If you consider yourself an entrepreneur, you probably consider yourself highly productive as well.
We business owners do have that reputation, of working long hours and getting more done than most. We may drop into bed with a big sigh at the end of another day of dealing with employees, markets, sales forecasts, strategic plans, bankers, customers and more - not taking into account the various crises that may emerge any given day. We see ourselves as producers and hear from those around us, "How do you ever get it all done?"
Then there are those nights when we play a mental video of the day and think we accomplished nothing. We feel that all we did is race from task to task, meeting to meeting, never completing anything except getting ourselves tired out.
Inc. magazine recently published the results of interviews with 15 successful entrepreneurs. The interviews focused on productivity, and the CEOs featured were highly efficient. I think they offered some interesting insights on various ways that entrepreneurs tackle their work and boost their own productivity.
One entrepreneur, who has developed a variety of Internet start-ups, spends a great deal of his work time finding the right people. His name is Kevin P. Ryan and he says there is one thing he won't delegate: hiring people to whom he can delegate. He believes that 80 percent of business comes down to having the right people, and acts on that belief by interviewing potential employees every day. The magazine quotes him as saying, "I never want to think, OK, we have our team. Instead, I think if we have 10 engineers or 10 directors, one of those is No. 10. Is there someone out in the market who is much better than our 10th person? The answer is generally yes."
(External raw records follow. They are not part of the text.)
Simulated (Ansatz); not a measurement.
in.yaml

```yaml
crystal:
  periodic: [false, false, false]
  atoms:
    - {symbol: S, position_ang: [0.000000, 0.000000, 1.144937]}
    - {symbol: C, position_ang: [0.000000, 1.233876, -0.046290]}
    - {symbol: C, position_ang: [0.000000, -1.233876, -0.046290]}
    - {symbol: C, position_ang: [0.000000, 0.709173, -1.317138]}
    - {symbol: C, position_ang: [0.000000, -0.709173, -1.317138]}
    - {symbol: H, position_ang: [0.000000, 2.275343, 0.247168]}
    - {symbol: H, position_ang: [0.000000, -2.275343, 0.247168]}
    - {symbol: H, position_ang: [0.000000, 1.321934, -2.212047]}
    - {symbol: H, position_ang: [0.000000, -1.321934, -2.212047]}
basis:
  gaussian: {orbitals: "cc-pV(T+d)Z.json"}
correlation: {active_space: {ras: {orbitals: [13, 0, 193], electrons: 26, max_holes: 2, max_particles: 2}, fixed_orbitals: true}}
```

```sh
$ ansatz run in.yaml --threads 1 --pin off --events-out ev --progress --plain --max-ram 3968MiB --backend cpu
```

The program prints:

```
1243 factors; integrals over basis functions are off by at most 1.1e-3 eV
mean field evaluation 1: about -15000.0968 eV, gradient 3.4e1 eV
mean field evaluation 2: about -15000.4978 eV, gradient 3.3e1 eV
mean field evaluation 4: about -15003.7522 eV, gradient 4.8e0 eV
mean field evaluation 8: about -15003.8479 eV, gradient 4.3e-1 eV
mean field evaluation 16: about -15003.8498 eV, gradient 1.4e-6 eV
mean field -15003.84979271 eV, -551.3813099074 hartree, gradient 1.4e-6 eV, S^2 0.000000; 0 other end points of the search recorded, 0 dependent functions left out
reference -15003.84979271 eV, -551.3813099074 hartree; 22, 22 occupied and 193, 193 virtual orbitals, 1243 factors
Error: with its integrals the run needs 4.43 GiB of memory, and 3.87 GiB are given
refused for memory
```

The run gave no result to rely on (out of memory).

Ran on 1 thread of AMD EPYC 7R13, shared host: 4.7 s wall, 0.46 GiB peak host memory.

Ryan has many methods within his organization that bolster his ongoing search. And as intense as that sounds, he feels the results are well worth it. He can delegate confidently and takes six or seven weeks vacation a year because he trusts he's got the best people running things back at the office.
Another business owner feels his high productivity was tied to flexibility. He always leaves blocks of time in his day open so he's ready to meet opportunities that arise out of nowhere. If a key customer calls or comes to the office, he usually has a window of time to meet as he likes to be no more than 50 percent scheduled. If he ends up with free time, he uses it to catch up on reading industry reports and the like. This approach sounds like a good antidote to feeling frazzled—and we know productivity rarely emerges from that frazzled feeling.
Barbara Corcoran, who built a hugely successful real estate company, has an interesting ABC letter system to organize her daily tasks. A is for time-sensitive items that push her business ahead and that only she can do. She has a sub-A category for other time sensitive items that wouldn't create a crisis if she didn't get to them that day. B items are important but without specific deadlines and Cs are items that really don't make a difference in the grand scheme of things.
Another entrepreneur featured in these interviews runs what I call an advertising empire. Jordan Zimmerman keeps himself in top physical condition, bikes about 25 miles a day and is at the gym every morning at 3:30 a.m.! He's on top of 20 major accounts and meets with teams from most of those accounts each day—meetings of about 15 minutes each. He communicates with employees and clients primarily by cell phone so he wastes no time chasing after people. When working on his computer, he keeps focused by having a second computer right next to him. If an unrelated idea pops into his mind (don't they always?) he turns to the second computer to park that idea and then returns to task. He usually has dinner with the family then works after the kids are in bed. He does all this on about four hours of sleep per night! When speaking at a university he might ask students why they sleep in on weekends. "Why would you sleep when that's your time to live?"
Catarina Fake, co-founder of Flickr, provided a refreshing contrast to the other entrepreneurs' hits on being productive. She thinks it is a "sickness" to keep trying to do more in less time. She likes to spend more time and likes to work on what feels like the right thing for her energy at that moment.
In her organizations there are few meetings and pretty constant sharing of ideas. Sounds like fun to me in an inspirational environment.
One of the best hints quoted in this Inc. article came from Julie Ruvolu, co-founder of Solvate, a provider of offsite office assistants. "If you're having trouble getting started on something, you're going to have trouble finishing it. Delegate it sooner rather than later."
That really makes sense to me and had I heard it years ago, I'd have saved a lot of wasted energy.